Australian killer kangaroo and demon duck fossils discovered


This is a video about Australia, 23.5 million years ago.

From ABC in Australia:

July 12, 2006

Fossil dig uncovers ‘killer’ kangaroos

By Melanie Christiansen for The World Today

A group of paleontologists say weird flesh-eating, galloping kangaroos once inhabited parts of Australia.

The team from the University of New South Wales says its latest dig at the Riversleigh fossil fields in north-west Queensland has uncovered new evidence of the ancient kangaroo, along with a creature they describe as the “demon duck of doom“.

The team says the two-week expedition has found fossilised remains from at least 20 previously unknown species.
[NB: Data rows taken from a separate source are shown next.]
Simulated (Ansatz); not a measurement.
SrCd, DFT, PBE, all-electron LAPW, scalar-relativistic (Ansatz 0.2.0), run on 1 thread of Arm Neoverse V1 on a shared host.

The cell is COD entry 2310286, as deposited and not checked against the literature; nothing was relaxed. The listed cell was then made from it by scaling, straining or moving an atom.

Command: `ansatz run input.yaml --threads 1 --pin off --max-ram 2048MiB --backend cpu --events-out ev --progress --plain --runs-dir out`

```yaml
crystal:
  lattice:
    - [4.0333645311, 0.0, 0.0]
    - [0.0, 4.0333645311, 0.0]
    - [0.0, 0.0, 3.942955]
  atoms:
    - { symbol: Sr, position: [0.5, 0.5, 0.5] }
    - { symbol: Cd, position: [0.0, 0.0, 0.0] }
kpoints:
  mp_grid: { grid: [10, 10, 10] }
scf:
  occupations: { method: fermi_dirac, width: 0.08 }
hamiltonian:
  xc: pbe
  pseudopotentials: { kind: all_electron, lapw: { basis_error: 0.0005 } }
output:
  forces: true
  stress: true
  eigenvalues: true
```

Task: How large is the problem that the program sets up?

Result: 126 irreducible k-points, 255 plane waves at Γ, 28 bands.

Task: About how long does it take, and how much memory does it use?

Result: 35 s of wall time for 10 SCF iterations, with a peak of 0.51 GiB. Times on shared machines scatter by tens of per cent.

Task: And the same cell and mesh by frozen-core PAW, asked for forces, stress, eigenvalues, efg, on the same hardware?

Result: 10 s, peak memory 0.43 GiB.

Professor Mike Archer, the Dean of Science at the University of New South Wales, says the kangaroo lived in the Riversleigh region somewhere between 10 million and 20 million years ago.

He says marsupials would not look like anything we recognise today.

“Because they didn’t hop, these were galloping kangaroo, with big powerful forelimbs, some of them had long canines like wolves,” he said.

“You could have been looking for Skippy but you would not have seen Skippy, you might have found his ancestor, who ended up eating you while you looked for the normal kangaroo.”

Also on the dig was Dr Sue Hand, a vertebrate paleontologist who has given the flesh-eating kangaroos her own description.

“This group of animals we affectionately call killer kangaroos; well muscled in teeth, not for grazing, these things had slicing crests that could have crunched through bone and sliced off flesh,” she said.

‘Demon duck’

Dr Hand says the latest fossil discoveries show that the killer kangaroos were not the only frightening creature around 10 million years ago.

“Very big bird … more like ducks, earned the name demon ducks of doom, some at least may have been carnivorous as well,” she said.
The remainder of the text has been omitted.